Concurring in Part and Dissenting in Part.
While the majority opinion goes to great lengths to point out the distinction between knowing receipt and knowing possession . of child pornography, and that proof of the latter is not enough to satisfy the former, I suggest that the only proof adduced by the Government here is of the latter. There is simply no non-speculative evidence that would tend to show, let alone prove beyond a reasonable doubt, that Miller received the eleven images — out of the 1200-1400 total on the zip disk — knowing that they were child pornography. Perhaps there is enough from which the jury could infer his knowing possession — because the images were on a password-protected zip disk that he acknowledged was his. However, without any evidence whatsoever that would point to how he accessed or obtained the child pornography images, let alone any evidence tending to show that he was or should have been aware of what they were at the time he took possession of them, I suggest that a jury could not properly find knowing receipt.
Knowing receipt is a much more serious crime than knowing possession. Generally, it carries with it a five-year minimum sentence and a twenty-year maximum, while knowing possession has no statutory minimum and the maximum sentence is ten years. See 18 U.S.C. § 2252A(b). Inferring “knowing receipt” from (a) the *82presence of the images on the zip disk, and (b) the differing “copied” dates requires too great a leap. When combined with the burden of proof beyond a reasonable doubt, it strains credulity.

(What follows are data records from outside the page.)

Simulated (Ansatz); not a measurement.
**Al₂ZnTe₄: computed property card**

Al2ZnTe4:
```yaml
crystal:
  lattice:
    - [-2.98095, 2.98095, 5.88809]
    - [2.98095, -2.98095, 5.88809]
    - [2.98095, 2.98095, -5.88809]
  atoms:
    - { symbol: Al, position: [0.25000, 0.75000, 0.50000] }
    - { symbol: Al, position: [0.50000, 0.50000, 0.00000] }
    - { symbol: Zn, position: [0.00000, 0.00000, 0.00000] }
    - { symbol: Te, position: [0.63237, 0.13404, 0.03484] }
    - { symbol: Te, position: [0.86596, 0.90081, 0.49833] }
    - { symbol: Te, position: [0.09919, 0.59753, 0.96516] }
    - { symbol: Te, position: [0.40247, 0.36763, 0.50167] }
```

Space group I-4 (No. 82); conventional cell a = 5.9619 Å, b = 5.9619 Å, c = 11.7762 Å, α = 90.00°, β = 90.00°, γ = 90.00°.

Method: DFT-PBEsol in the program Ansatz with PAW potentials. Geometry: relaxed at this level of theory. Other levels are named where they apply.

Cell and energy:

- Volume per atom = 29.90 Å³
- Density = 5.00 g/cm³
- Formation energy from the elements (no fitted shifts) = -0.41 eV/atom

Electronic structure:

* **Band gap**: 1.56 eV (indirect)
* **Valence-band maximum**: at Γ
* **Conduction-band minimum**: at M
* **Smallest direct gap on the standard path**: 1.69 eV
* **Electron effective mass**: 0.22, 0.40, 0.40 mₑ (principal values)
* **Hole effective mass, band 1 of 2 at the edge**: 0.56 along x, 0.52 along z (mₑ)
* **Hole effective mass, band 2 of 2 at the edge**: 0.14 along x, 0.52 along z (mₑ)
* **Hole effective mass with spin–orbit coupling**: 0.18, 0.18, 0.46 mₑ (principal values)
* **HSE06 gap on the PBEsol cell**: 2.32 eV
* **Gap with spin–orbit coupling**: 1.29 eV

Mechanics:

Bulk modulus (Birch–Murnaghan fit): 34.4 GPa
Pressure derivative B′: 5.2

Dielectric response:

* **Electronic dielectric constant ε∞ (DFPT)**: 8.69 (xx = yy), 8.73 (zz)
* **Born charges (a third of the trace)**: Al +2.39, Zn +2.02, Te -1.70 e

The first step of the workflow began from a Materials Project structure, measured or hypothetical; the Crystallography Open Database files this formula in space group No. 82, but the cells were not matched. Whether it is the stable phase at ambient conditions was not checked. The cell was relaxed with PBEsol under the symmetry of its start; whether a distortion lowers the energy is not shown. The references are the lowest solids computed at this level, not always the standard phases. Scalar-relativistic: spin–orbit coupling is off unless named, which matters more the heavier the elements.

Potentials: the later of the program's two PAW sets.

There were at least 1200 images on the zip disk and the Government only characterized twenty-less than 2% — of them as child pornography.1 Thirteen of the twenty images were created on October 13, 2002, one on October 29, 2002, five on December 17, 2002, and one on December 20, 2002. It should be noted that the thirteen copied on October 13 were among 586 image files copied to the zip disk over a seven-hour period, at intervals suggesting they were copied automatically. (The record before us does not indicate how many total images were copied on the three dates other than October 13.) Further, the District Court determined that only eleven of the twenty images put forth by the Government — less than 1% of all of the images on the zip disk — constituted child pornography.
Given the amazing capabilities of technology to trace and find, backtrack and connect, so as to prove the source and path of computer-generated and-transmitted data, the sheer inability of the Government to posit a non-speculative explanation as to how these images came to be on the zip disk, let alone prove they were “knowingly received” by Miller is, to me, striking.
I would REVERSE the jury verdict as to knowing receipt and REMAND for re-sentencing on the possession charge.2
. The Government’s expert did not even know the total number of images on the zip disk, testifying that there were between 1200 and 1400. The defendant's expert testified that there were 1373.
. I do agree with the majority that the perjury enhancement was improperly applied and that the knowing possession of child pornography is a lesser-included offense of the knowing receipt of child pornography.